Three programs up for elimination at next BOT meeting

Cassie Buchman, News Editor

UPDATE: This story has been updated from last night’s article with quotes and information from Eastern President David Glassman

The university administration will ask the board of trustees to consider the elimination of three degree programs at its meeting Friday.

These programs are the bachelor’s in Africana Studies, career and technical education and adult and community education, according to a board report attached to the meeting’s agenda.

Philosophy was originally slated to be considered for deletion, but following an agreement between the administration and philosophy faculty, the administration will rescind its recommendation for elimination of the philosophy major to the Board, Eastern President David Glassman said in an email.

The agreement includes philosophy faculty going down from seven full-time faculty to four full-time faculty through attrition by the Summer of 2019 and getting 20 majors in the philosophy program by 2020.

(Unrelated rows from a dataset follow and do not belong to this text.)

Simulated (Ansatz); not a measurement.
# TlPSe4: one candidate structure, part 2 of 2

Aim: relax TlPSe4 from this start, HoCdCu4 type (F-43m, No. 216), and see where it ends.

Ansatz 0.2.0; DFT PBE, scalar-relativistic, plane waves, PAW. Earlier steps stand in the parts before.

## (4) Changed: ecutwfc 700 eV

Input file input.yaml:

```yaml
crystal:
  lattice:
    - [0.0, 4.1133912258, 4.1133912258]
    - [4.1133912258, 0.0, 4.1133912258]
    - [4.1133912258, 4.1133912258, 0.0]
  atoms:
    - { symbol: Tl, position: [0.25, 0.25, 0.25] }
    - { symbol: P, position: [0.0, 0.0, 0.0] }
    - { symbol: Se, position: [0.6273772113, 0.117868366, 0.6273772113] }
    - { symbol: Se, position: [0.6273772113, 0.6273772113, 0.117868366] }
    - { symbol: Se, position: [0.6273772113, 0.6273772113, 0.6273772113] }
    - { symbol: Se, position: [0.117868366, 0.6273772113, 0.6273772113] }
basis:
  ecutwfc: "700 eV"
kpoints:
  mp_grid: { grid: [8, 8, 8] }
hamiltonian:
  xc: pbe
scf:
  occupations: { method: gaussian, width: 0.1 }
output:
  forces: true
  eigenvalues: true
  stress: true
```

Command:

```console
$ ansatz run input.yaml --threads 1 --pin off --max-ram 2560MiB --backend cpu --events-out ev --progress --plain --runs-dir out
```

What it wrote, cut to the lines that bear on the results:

If either of these conditions are not met,Glassman said the administration will bring back the recommendation that the program be eliminated to the Board of Trustees.

“I am very pleased that this agreement could be made through collaborative discussions between the administration and the dean of the College of Arts and Humanities, the chair of the Philosophy Department and the philosophy faculty,” Glassman said.

Workgroup No. 7, which looked at academic programs during the vitalization project, originally recommended seven programs be considered. After further administrative considerations, this was narrowed down to four programs.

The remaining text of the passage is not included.